Chapter 3 Chi-squared Test of Independence

In the previous topic, we compared proportions between two independent populations via the two-sample test of proportions. The chi-squared test of independence also allows such comparisons, and there is no restriction on the number of categories (or populations). For example, we could use the chi-squared test of independence to test whether there is a significant difference in the proportion of US adults who say they use Facebook between two groups: those aged 18-29, and those aged 30-49. We could also test whether there is a difference between more than two groups: those aged 18-29, those aged 30-49, as well as those aged 50-64, and those aged 65 and older. Another way to describe the chi-squared test of independence is to say that it allows us to test whether there is an association between two categorical variables. Consider the hypotheses

\(H_0:\) There is no association between Facebook usage and age

versus

\(H_1:\) There is an association between Facebook usage and age.

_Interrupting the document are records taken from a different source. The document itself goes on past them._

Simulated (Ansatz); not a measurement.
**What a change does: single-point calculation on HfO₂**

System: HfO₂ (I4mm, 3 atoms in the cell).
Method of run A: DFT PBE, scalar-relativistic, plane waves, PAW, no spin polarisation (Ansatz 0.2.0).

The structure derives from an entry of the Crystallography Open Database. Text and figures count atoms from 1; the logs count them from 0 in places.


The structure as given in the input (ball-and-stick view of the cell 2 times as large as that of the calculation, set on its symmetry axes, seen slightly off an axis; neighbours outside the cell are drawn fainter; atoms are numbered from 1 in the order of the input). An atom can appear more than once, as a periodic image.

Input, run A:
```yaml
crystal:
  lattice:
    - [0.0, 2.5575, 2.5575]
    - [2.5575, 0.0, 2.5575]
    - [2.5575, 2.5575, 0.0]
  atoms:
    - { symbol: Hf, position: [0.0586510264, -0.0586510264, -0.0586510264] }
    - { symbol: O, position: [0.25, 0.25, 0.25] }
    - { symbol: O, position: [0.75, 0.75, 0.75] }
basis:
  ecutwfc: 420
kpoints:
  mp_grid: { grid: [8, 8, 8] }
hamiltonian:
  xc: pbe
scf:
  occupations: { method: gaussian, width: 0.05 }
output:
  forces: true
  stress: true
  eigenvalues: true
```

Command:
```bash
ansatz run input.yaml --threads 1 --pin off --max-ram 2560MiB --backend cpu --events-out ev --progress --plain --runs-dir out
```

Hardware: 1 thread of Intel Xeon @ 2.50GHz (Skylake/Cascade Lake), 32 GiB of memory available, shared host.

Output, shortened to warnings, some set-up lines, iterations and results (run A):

These hypotheses can be tested via a chi-squared test of independence.

Since there are two categorical variables involved with a chi-squared test of independence, it is useful to look at a two-way table so we can see the observed number in each category. A survey was carried out (Auxier and Anderson 2021) to better understand Americans' use of social media, online platforms, and messaging apps. The below two-way table shows the number of people who say they use Facebook by age group:

Age Use Facebook Do not use Facebook
18-29 154 66
30-49 320 96
50-64 279 103
65+ 215 214

For the chi-squared test of independence, the degrees of freedom is:

Degrees of freedom for chi-squared test of independence:

\(\text{df} = (r - 1)(c - 1),\)

where:

  • \(r\) is the number of rows (i.e. the number of categories in the first variable)
  • \(c\) is the number of columns (i.e. the number of categories in the second variable).

In our example, there are four rows and two columns, so we have that

\[\text{df} = (4 - 1)(2 - 1) = 3\times 1 = 3.\]

Your turn

Suppose a group of university students have been asked how often they smoke, and possible answers are:

  • Never
  • Sometimes
  • Often.

Also suppose the students have also been asked how frequently they exercise, with possible answers:

  • Never
  • Occasionally
  • Regularly
  • At least once a day

If we were to carry out a chi-squared test of independence to test for an association between smoking and exercise, what would the degrees of freedom be for this test?

\((3 - 1) \times (4 - 1)\)

6

References

Auxier, Brooke, and Monica Anderson. 2021. “Social Media Use in 2021.” Pew Research Center. 2021. https://www.pewresearch.org/internet/2021/04/07/social-media-use-in-2021/.